The Indian government is not very pleased with the allegation that the government is ignoring broadband in India. Telecom minister A.Raja said that releasing spectrum for broadband wireless access might help bridge the gulf between the governments promise of 20 million subs by 2010, and the woeful situation of not even 3 million subs as 2007 (ironically, the Year of Broadband) draws to a close. The government has issued guidelines for BWA services, looking to address the lack of broadband in rural areas:
Spectrum in the 2.5 GHz band is going to be auctioned, limited, however to only Category A ISPs, state owned telcos BSNL and MTNL, and Universal Access Service Licence holders (mostly, private telecom operators). The base price of the auction will be 25 percent of amount for 3G spectrum, and there’s annual charge of 0.5 percent of Adjusted Gross Revenue (AGR), which may be revised to 1 percent after 3 years. There are rollout obligations, no mergers or reselling of spectrum is permitted. [release]

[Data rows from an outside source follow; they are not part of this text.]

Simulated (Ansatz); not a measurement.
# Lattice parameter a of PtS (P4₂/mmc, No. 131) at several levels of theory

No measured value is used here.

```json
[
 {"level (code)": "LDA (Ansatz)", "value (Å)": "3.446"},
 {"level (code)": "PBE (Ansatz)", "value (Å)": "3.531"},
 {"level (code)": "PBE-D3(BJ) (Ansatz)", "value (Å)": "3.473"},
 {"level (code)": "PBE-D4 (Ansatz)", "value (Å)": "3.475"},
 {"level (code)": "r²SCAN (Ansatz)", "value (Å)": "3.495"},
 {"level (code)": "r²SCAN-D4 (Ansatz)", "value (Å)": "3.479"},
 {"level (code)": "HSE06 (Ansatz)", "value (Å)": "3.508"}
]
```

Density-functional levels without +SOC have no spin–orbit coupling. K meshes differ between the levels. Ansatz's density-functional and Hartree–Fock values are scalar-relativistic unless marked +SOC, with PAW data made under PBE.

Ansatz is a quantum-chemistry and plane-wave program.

Frankly, broadband is not 3G or akin the same as mobile telephony, so a similar set of guidelines should not have been set. While prevention of hoarding of spectrum (and licences) is welcome, broadband is a business most operators are struggling with. Rollout obligations – particularly in case of a costly rural rollout – coupled with a price discovery mechanism like auctions, might not find many takers, apart from large telecom operators who are willing to take a punt on wireless broadband.